Lecture Notes: Solar Cooling Technology and the Future of Energy-Efficient HVAC

One. Course Details

This is a guest lecture for EE292H Engineering and Climate Change at Stanford University, delivered by Sasha Mazzo, co-founder of New World Machines. A non-technical entrepreneur with deep experience in cleantech commercialization, Sasha shares the journey of reinventing the 170-year-old absorption chiller technology to create a low-cost, solid-state cooling system powered by solar thermal energy, waste heat, or natural gas.
The lecture covers:

• The fundamental difference between photovoltaic (PV) and solar thermal energy conversion

• The stagnation of air conditioning technology over the past 30 years

• How absorption chillers work and their historical limitations

• New World Machines’ breakthrough microchannel solid-state chiller design

• Modular system architecture and its performance advantages

• Real-world applications from commercial buildings to off-grid refrigeration

• Cleantech startup strategies for market entry and customer adoption

• An open Q&A addressing technical performance, manufacturing costs, and business models

Two. Key Learning Takeaways

• Solar thermal panels convert 60% of incoming sunlight to usable heat, compared to just 15-20% for state-of-the-art photovoltaic panels, making them far more efficient for cooling applications.

• Conventional vapor-compression air conditioning has improved by only 30% in 30 years (1% per year), lagging far behind other energy technologies like lighting and batteries.

• Absorption chillers, invented in 1850, use heat instead of electricity to produce cooling but have been limited by high cost, low reliability, and bulky mechanical design.

• New World Machines’ solid-state chiller eliminates all moving parts inside the machine, cutting manufacturing costs by 70% and reducing maintenance to near zero.

• A modular "ice book" architecture allows systems to scale from 5 tons to 500+ tons by stacking identical units, enabling dynamic load matching and fault tolerance.

• The technology achieves a COP (Coefficient of Performance) of 1.6 for single-effect operation, 75% more efficient than traditional absorption chillers.

• The most viable market entry strategy for new HVAC technologies is supplemental peak shaving rather than full system replacement, reducing customer risk and enabling 1-2 year payback periods.

Three. Course Gold Quotes

1. "Air conditioning has improved by 1% per year for 30 years. We’ve gone to the moon, invented the internet, and electrified transportation—but we still cool buildings the same way we did in 1950."

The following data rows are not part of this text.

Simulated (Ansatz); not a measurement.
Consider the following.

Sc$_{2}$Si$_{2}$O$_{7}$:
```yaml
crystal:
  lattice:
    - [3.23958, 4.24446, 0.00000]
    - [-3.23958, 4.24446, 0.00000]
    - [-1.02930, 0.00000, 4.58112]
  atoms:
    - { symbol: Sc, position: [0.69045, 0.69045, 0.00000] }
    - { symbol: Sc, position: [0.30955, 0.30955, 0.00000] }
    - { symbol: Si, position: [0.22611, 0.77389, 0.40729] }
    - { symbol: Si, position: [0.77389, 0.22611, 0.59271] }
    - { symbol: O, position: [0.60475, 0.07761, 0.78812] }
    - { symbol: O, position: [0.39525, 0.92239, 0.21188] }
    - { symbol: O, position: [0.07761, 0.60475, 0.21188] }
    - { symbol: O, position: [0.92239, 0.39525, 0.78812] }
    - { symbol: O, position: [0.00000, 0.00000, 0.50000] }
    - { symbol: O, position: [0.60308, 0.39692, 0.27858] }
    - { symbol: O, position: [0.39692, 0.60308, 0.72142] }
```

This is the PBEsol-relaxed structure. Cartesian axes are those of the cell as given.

2. "The biggest mistake engineers make is building the technology first and then looking for customers. Steve Blank was right: you have to get out of the building and talk to people before you write a single line of code or cut a single sheet of metal."

3. "Solar thermal is the forgotten renewable. Everyone talks about PV, but 60% efficiency beats 20% efficiency every single time—especially when you need heat to make cold."

4. "HVAC customers are the most risk-averse people on the planet. They don’t care if your technology is revolutionary. They care if their building stays at 72 degrees 24/7."

5. "We didn’t try to make the big old absorption chiller smaller. We started from scratch and asked: what’s the smallest possible machine that can do the same job?"

6. "Waste heat is the world’s most underutilized energy resource. A third of all energy we produce is dumped as heat—we just need a way to turn it into something useful."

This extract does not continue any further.